See attached schematic.  It's the front end I want to understand thoroughly

I can kinda figure some of it out, but the details escape me - so what I can figure is:
A. The audio signal comes in to Q115 base and Q114 base

B: Q115 and Q117 form some kind of differential circuit, handling the negative audio half cycle

C: Q114 and Q116 form a similar differential circuit, handling the positive audio half cycle

D: The other inputs to these differential circuits (Q116 base + Q117 base) have some sort of varying DC voltage on them generated across C115 via R132/R131 which form some sort of voltage divider dependent on the average output voltage (to the speaker) and R132/R131 are critical (1% tolerance).

E: The collectors of Q114 and Q115 drive the next stage in the amplifier

F: This amplifier has +/- 90V supply rails (+B1 / -B1). OK it also has +/- 45V but they are only used for the Class G output stage

However I have various questions about the circuit and so far google did not find a description of the operation

1. I'm not sure why the input waveform is 'compared' with the output and how that affects the signal passed on to Q118 base / Q119 base (the next stage of the amplifier)?

2. Q112 somehow sets the emitter voltage for the differential pair Q115/Q117 and likewise Q113 sets the emitter voltage on Q114/Q116 but why do we need two more transistors (Q112/Q113) and such a sophisticated circuit to do this?  Is this some sort of constant current circuit and what should the DC emitter voltages of Q114/Q116 and Q115/Q117 pairs be with no audio input?

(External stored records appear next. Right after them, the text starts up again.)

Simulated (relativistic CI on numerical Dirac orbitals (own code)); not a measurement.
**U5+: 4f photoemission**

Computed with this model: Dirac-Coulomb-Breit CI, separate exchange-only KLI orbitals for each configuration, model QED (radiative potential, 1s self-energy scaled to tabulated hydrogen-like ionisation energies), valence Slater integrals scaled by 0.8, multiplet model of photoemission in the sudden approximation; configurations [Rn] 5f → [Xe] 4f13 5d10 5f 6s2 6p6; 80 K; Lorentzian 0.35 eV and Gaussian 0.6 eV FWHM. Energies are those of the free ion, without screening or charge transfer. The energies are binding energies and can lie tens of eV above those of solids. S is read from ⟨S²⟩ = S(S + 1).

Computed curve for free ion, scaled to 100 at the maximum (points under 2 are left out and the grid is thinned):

3. The voltage divider made up of D105+D106+R119+R120+D107+D108 in series sets the base voltages for Q112/Q113 but the pairs of diodes in series would suggest the base of Q112 is about 1.1V negative of the emitter and the base of Q113 is about 1.1V positive of the emitter - but obviously that can't be the case.  What are these four diodes doing?

4. What DC voltage should on base of Q118 and Q119 with no audio input?

Hopefully someone can help me understand the circuit better, or explain where I already have some errors in my understanding

TIA

dmills:
D is wrong, they get a divided down sample of the audio output (closing the negative feedback loop that sets the closed loop gain), C115 forces the gain to unity at DC to reduce DC offset at the speaker terminals.

1: Negative feedback is one of the foundational methods in modern electronics, by giving the circuit massive gain and then subtracting a fraction of the output from the input you both reduce distortion and stabilise the gain (It does not matter what the open loop gain is, so long as it is large). This is used in essentially EVERY modern audio amplifier that is not tweaky audiophile bullshit).

2: These transistors do not set emitter voltage, they set emitter CURRENT, consider Q113, the base is held two diode drops above the negative rail (D107,D108) so the emitter is one diode drop above the negative rail, so the emitter current is (0.7/150 (R122)) = ~5mA.

3: The diodes set the base voltages and hence the emitter voltages to cause a constant current to flow in the emitter resistor, see 2, this is a totally standard 'constant current' source, if not a particularly good one, you can do better with a transistor instead of the diodes.

4: With no signal (and the feedback in balance) the current in each of the long tailed pairs collectors will be approximately equal to half the emitter current (as defined by the current source), so 2.5mA, which across a 1k load resistor will develop 2.5V. Putting the emitter of Q118 1.8V below the rail, and thus causing approximately 8mA to flow in collector circuit Q118. By the same argument Q119 also passes about the same current.
Once there is a difference in the voltages at the base of the long tailed pairs, one of these transistors will be turned on harder and the other one turned off further, the current difference driving the following stage (Q123,Q124).

dicky96:

2. Yes I did consider in the OP that I thought Q112 / Q113 quote: 'Is this some sort of constant current circuit ' and thank you for explaining to me in more detail how this works. I had clearly missed how R121/R122 also are part of the base-emitter circuits and that is how we have the correct B-E voltage drop even with the two diodes.  So the pair of diodes in series are effectively acting as voltage references in this circuit, yes?

As you know this circuit well, what voltage should I expect to see on the emitters of the of the pairs Q114/Q115 and Q115/Q117 with no input?

best regards

TimFox:
A good monograph on solid-state linear audio amplifiers:
G R Slone, "High-power Audio Amplifier Construction Manual", McGraw Hill, 1999.  ISBN 0-07-134119-6
Chapter 4 discusses input stages.

--- Quote from: dicky96 on November 29, 2022, 07:01:49 pm ---B: Q115 and Q117 form some kind of differential circuit, handling the negative audio half cycle

C: Q114 and Q116 form a similar differential circuit, handling the positive audio half cycle

--- End quote ---
Nope to both of those. (The "half cycle" stuff).